It also spells an emerging news culture which is being shaped by easy access to technology. Audience- seeking news organisations are increasingly willing to convert lurid excesses filmed and uploaded by their own reporter or somebody else, into the stuff of news. That includes not just a channel like News Live whose editor Atanu Bhuyan uploaded a three-video series called ‘Girl in the City’ between July 11 and 12 on YouTube, but also dozens of lurid mms clips which find their way into news. Something is changing and its not exactly uplifting our civilisational quotient.
Vigilante morality is now upping the ante for what is permissible in the garb of news. Moral judgements creep into Mr Bhuyan’s tweets. “CCTV footage of Club Mint bar shows the molestation victim with two of her female friends apparently drunk after consuming alcohol#Guwahati .” Followed by, “The footages also suggest they fought among themselves inside the bar and even had a heated argument after coming out of the bar#Guwahati .” Then he says, “Hathi jai bajare, kukur bhuke hajare” (If the elephant goes to the market, dogs will bark.) Meaning what?

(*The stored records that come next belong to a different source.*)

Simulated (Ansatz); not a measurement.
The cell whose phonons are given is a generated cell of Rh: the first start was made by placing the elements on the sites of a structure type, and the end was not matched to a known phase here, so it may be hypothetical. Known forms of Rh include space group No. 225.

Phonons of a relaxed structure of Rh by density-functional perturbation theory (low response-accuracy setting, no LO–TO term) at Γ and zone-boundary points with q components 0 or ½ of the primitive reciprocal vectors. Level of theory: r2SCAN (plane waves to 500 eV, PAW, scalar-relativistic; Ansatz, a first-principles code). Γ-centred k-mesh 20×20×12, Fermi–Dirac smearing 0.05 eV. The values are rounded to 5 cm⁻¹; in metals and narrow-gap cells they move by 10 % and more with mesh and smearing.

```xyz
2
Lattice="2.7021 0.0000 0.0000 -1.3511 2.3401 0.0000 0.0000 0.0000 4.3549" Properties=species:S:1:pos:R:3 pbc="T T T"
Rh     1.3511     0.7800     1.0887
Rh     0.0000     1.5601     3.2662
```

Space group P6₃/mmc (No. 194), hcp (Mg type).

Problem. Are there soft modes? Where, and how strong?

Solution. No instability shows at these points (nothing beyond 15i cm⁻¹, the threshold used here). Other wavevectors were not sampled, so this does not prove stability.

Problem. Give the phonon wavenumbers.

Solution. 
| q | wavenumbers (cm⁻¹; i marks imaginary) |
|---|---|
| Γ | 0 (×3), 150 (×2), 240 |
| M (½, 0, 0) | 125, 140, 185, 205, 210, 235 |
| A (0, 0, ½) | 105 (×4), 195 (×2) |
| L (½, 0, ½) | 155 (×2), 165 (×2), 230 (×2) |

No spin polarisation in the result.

Raw footage has immediacy. It can ignite revolutions, but it can also violate persons in savage ways. And it is aiding a coarsening of what passes for news. One of Mr Bhuyan’s Girl in the City videos has been removed from YouTube. The other two show the girl being mauled after she has fallen to the ground, her clothes being pulled at. And when she manages to stagger to her feet, guess what? She has a mike stuck into her face by a reporter.
As for the Delhi-based channels who went on to host discussions on the ethics of this incident—just because some footage is downloadable do you have to use it in your news bulletin? Several did, including NDTV. Headlines Today, NewsX, and others. ABPNewsTV says it did not, as a conscious policy. If you use embarrassing (and that is a mild word) footage of Abhishek Singhvi from YouTube he will sue you, so you don’t. But an assaulted schoolgirl on a Guwahati street is fair game.
The crudely graphic use of language on Hindi channels like Aaj Tak and IBN7 which accompanied the show of footage, should not be the stuff of news. They kept hollering that she was being scratched, torn apart. And Ravish Kumar’s moralistic thundering on NDTV India is not news either. Living off saleable footage for an inordinately long time is not news. But that is what YouTube has made possible.